In contrast to the approach in Kolstad, the standard articulated in Home Ins. requires neither a showing of malice nor awareness of the violation of a protected right, representing the lowest threshold, and the least stringent form, for the state of mind required to impose punitive damages. By implementing a lower degree of culpability and eschewing the knowledge requirement, applying this standard adheres to the City Council's liberal construction mandate while remaining{**30 NY3d at 334} consistent with the language of the statute (see Administrative Code § 8-502 [a]).[FN2]

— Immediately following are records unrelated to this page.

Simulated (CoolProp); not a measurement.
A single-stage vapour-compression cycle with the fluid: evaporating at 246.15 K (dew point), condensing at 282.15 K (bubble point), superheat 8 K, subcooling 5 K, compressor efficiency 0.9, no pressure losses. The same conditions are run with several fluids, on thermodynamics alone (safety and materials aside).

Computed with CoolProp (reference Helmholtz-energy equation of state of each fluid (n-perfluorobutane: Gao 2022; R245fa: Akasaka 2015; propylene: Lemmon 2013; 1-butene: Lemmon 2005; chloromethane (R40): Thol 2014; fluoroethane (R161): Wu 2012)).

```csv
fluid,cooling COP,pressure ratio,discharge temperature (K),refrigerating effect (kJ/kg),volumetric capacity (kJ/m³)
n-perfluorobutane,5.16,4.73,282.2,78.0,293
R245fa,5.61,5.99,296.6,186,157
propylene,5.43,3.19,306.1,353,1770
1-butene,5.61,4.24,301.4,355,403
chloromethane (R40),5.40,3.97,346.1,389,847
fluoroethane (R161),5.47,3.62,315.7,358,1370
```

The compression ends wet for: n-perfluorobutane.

Moreover, NYCHRL violations, by their very nature, inflict serious harm "to both the persons directly involved and the social fabric of the city as a whole" (Rep of Comm on Gen [*6]Welfare, Local Law No. 85 [2005], 2005 NY City Legis Ann at 537). The standard for punitive damages articulated in Home Ins., while requiring an appropriate showing of heightened culpability for punitive damages consistent with the language of the provision at issue, is nevertheless properly reflective of the serious and destructive nature of the underlying discriminatory conduct and the goal of deterring "future reprehensible conduct" (Ross, 8 NY3d at 489). Furthermore, subjecting NYCHRL defendants to punitive damages under this standard encourages nondiscriminatory behavior and the development and application of appropriate employment criteria. In sum, this approach is the most liberal construction of the statute that is "reasonably possible" and furthers the purpose of the NYCHRL.

IV.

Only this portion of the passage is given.